I get the no. of component for a 500GB vDisk to be 14 –
SiteA – 500GB – Component0-255GB and Component1-245GB – 2 components
SiteA – 500GB – Component0-255GB and Component1-245GB – 2 components – Mirror/SFTT-1
SiteA – 1 Witness for component0 and 1 Witness for Component1. This is because of SFTT. – 2 components
SiteB – 500GB – Component0-255GB and Component1-245GB – 2 components
SiteB – 500GB – Component0-255GB and Component1-245GB – 2 components – Mirror/SFTT-1
SiteB – 1 Witness for component0 and 1 Witness for Component1. This is because of SFTT. – 2 components
Witness site – 1 for component0 and other for component1 – 2 components
Is my understanding correct?
OK – that is a lot of information to take on-board. Let me see if we can simplify it a little bit.

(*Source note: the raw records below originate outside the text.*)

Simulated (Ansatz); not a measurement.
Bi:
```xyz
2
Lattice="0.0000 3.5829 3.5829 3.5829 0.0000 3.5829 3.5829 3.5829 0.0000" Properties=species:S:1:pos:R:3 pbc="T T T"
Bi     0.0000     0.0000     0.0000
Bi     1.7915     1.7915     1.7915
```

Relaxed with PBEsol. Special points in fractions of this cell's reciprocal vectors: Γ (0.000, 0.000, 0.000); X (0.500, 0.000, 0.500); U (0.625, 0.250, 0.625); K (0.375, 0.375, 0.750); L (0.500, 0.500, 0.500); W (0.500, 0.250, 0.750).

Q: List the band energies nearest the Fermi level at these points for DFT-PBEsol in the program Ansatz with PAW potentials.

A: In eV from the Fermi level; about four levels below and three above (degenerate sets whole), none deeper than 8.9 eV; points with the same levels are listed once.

Let’s take your first example: “3 for swap, 3 for VM home space, 6 for vmdks – 12”. In this, we are stating 3 for swap and home since this is Stretched Cluster, so RAID-1 mirroring with a witness for swap and home, giving us 3 components, 1 x SiteA, 1xSiteB, 1 x WitnessSite. Thus this is PFTT=1, SFTT=0.
I don’t understand your next example which states “Either SiteA or SiteB will also have 2 additional Witnesses, one for component0 and the other for component1 – 2 components”. Where are you deriving these additional components from? If this is PFTT=1, SFTT=0, then there are no additional witnesses at either site. To the best of my knowledge, the only time we would have witnesses at SiteA or SiteB is when SFTT>0 and we are protecting VMs in the same site as well as across sites.
Are you using https://storagehub.vmware.com/t/vmware-vsan/vsan-stretched-cluster-guide/bandwidth-calculation-5/ as your reference?
Thanks for your reply. My bad, I missed the email notification.
I have taken these examples from vSAN Stretched Cluster Guide, Pg. no. 28.
Example-1
When PFTT=1 and SFTT=0, VMKD1=500GB (Compopent0=255GB and Component1=245GB)
The Witness component will only exist in the Witness site as local site policy isn’t in place. Which is why the first example gives us 6 components for VMDK1.
This I understand now.
Example-2
When PFTT=1 and SFTT=1 (RAID-1), VMKD1=500GB (Component0=255GB and Component1=245GB)
The guide gets the below nos. –
3 for swap, 7 for VM home space, 14 for vmdks = 24
The no. of components for VMDK1 is 14 [5 at SiteA(4 data and 1 Witness component, SFTT=1), 5 at SiteB(4 data and 1 Witness component, SFTT=1) and 4 at Witness site].
I understand the component bifurcation for VMDK1. But the example has just 3 component for VMSWAP, whereas 7 for VMHome.
Shouldn’t VMHome and VMSwap follow the same PFTT and SFTT, therefore have the same no. of components?
Example-3
When PFTT=1 and SFTT=1 (Erasure coding), VMKD1=500GB (Component0=255GB and Component1=245GB)
The guide gets the below nos. –
3 for swap, 9 for VM home space, 18 for vmdks = 30
For VMKD I also get 18 and below is my calculation –
4 for Component0 in SiteA – 3 data and 1 parity
4 for Component1 in SiteA – 3 data and 1 parity
4 for Component0 in SiteB – 3 data and 1 parity
4 for Component1 in SiteB – 3 data and 1 parity
2 Witness components for Component0 and Component1 at Witness site. Thus giving us a total of 18 components.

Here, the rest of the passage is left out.